God have mercy on the soul of Jack Chick, the father of countless garish mini comics that litter laundromats and bus stations around the globe. Chick’s infamous cartoon tracts have been translated into hundreds of languages and are meant to terrify unbelievers into a godly way of life.
Chick was 92 when he died yesterday. He had been pumping out his comics for decades and decades, warning people away from such dangers as Harry Potter, Dungeons and Dragons, C.S. Lewis, evolution, Pat Robertson, Halloween, and of course Catholicism. The Catholic Church was a favorite target, and his tracts advance a version of Church history that can only be described as ultrabonkers.
He says, for instance, that the Vatican keeps a “big computer” on which is listed your (yes, your) name, to streamline future persecutions; that the Church created both Islam and the Holocaust to help it oppress the Jews; and that the secret commie John Paul II engineered his own fake assassination attempt. Also, it was the Jesuits who killed Abraham Lincoln.
Even if you do believe that Catholicism is a false, non-Biblical religion that leads Christians astray . . . seriously, Abraham stinkin’ Lincoln.

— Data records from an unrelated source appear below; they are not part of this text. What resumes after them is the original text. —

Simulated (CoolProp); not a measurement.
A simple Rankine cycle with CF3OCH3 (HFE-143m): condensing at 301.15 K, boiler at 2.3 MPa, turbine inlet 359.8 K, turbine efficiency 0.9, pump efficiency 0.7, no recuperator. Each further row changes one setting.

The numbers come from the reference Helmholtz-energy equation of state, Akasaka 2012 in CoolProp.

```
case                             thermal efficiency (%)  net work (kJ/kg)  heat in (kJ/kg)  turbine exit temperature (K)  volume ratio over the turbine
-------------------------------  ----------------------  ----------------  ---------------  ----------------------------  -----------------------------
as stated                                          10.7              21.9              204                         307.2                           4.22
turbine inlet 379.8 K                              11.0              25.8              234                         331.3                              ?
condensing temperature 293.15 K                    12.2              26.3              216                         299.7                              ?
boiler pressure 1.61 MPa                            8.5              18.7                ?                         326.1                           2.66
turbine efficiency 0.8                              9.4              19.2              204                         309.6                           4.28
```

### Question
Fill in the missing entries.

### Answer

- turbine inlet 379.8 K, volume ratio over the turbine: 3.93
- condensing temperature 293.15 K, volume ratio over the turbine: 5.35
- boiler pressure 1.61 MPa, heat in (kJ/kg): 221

The comics are flashy and grotesque, full of fat, grinning demons, smarmy tempters, spittle-flecked evildoers with pouchy cheeks and wickedly curling eyebrows, and hapless victims with sweet, vulnerable eyes and gently curling hair. Angels drag astonished souls through the heavens like bundles of laundry; sweaty Arabs wield evil, eastern daggers; the dead pop up through the soil of their graves like jack-in-the-boxes, scratching their heads in astonishment as they come face to face with immortality, of all things.
Chick’s materials openly scream “I AM EXTREMELY CRAZY AND SHOULD NOT BE TRUSTED WITH THE CARE OF A HOUSE PLANT, MUCH LESS YOUR SOUL.” So why did he have such a huge following, and why was his business so robust? What is it that makes functioning adults trust, believe, and even champion a cause led by an obvious lunatic, and what makes them not even care whether he’s telling the truth?
Along with his prowess for crude emotional manipulation, Chick masterfully wielded two powerful weapons: fear and self-righteousness. They work together. You persuade your mark that he is in terrible, imminent danger of something that cannot be reversed (and what kind of fool would not listen to a warning like that?), and then you persuade him that he can find himself securely on the right side of everything simply by checking the right box
(and what kind of idiot wouldn’t want to be on the right side?).
Combine the fear that is too risky to ignore with a prize that is too delightful to reject, and you can say any ridiculous thing, any lie that two seconds of research will refute in a twinkling, and no one will care. Think you’re too smart to fall for an appeal as crude as Chick’s? Think again, 2016 America. Fear and self-righteousness Trump reason every time.